Why Traditional Training Doesn’t Work

Why Traditional Training with SMEs Doesn’t Work - Dr. Jim Guilkey

When I was assistant director of flight education at Ohio State, I remember an FAA training manual with an image that depicted a student’s head being cracked open and the instructor pouring knowledge into the learner’s brain. Unfortunately, many corporate training organizations still believe that effective learning is as simple as filling the learner’s head with knowledge.

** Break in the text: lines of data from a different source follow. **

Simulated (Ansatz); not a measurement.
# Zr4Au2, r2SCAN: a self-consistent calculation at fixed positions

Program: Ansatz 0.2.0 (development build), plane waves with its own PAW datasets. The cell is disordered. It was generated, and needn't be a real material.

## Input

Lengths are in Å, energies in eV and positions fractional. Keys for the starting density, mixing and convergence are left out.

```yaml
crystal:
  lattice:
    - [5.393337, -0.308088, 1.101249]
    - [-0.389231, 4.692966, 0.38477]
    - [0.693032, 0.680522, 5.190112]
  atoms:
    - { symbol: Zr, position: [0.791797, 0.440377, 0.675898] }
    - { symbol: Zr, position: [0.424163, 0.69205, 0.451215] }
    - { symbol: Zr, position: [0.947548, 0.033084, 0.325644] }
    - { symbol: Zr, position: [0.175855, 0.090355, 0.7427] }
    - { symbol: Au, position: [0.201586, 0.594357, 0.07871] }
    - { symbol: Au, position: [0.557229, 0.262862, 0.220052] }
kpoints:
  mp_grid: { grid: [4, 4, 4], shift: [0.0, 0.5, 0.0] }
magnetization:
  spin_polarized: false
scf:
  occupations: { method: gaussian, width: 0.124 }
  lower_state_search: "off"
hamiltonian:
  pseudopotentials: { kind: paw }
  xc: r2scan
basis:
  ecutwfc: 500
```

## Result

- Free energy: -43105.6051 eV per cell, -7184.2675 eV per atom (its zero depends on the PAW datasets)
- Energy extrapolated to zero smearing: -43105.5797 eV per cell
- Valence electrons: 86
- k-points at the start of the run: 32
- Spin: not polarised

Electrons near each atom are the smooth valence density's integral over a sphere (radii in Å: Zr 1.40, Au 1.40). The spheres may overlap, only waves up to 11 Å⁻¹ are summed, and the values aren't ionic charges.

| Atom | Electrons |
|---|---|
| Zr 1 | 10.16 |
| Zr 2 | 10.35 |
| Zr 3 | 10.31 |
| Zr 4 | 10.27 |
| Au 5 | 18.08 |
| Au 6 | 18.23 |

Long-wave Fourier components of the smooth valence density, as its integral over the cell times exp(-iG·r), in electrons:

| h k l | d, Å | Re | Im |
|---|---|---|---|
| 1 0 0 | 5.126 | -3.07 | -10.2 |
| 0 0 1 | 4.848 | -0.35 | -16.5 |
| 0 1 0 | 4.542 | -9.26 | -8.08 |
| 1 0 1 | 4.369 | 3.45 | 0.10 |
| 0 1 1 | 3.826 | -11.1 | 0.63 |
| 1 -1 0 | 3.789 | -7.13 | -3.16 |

 Enter the subject matter expert (SME). These are the folks you’re probably using right now to do your training. They might know a lot about your business and its operations—they’ve got some good stuff to pour in if they could just crack those skulls open—but they don’t know anything about how people learn. At Ohio State, I taught in the ground school for flight instructors. At the beginning of the semester, I would ask the class, “Who thinks they are the best at landings?” I would then select one of the students who had raised a hand and ask the student to come to the front of the room and teach the class how to do perfect landings. The heartfelt attempt was always a disaster. These “experts” were superior at landing an aircraft but had no idea how to structure a lesson on landings. They would normally begin with detailed specifics (e.g., “when turning on the final approach …”) rather than a general introduction (i.e., “There are three main phases to landing an aircraft …”). Great pilots, even though they are experts on the subject matter of flying, do not inherently know how to teach or understand methods for structuring effective learning.

Most SMEs are like those great pilots. The pattern of a traditional training program features an SME lecturing at the front of a room and from there the students read, read, read and then try to demonstrate knowledge by completing a multiple-choice test that only assesses an ability to memorize. The learner’s focus is on passing the test and moving on as quickly as possible. We need to develop businesses filled with problem solvers, not memorizers. We need learners who can apply what they learn, not regurgitate information poured into them by an SME. Traditional training fails because it doesn’t account for HOW people learn or what they need to accomplish on the job. Moreover, traditional training doesn’t offer any meaningful way to measure results (those multiple-choice tests actually tell you nothing), so you don’t have a way to tell if your training program is working.

M-Pact learning, by contrast, works with SMEs to develop the content employees need to acquire and then carefully designs a structured learning experience built on a knowledge of how people learn. As a result, with an M-Pact learning approach, you develop employees who digest what they learn, can apply it at work, and are capable of problem solving when the real world intervenes in ways that pouring facts into their heads could never anticipate. Traditional training simply doesn’t work. So why do you keep investing in it?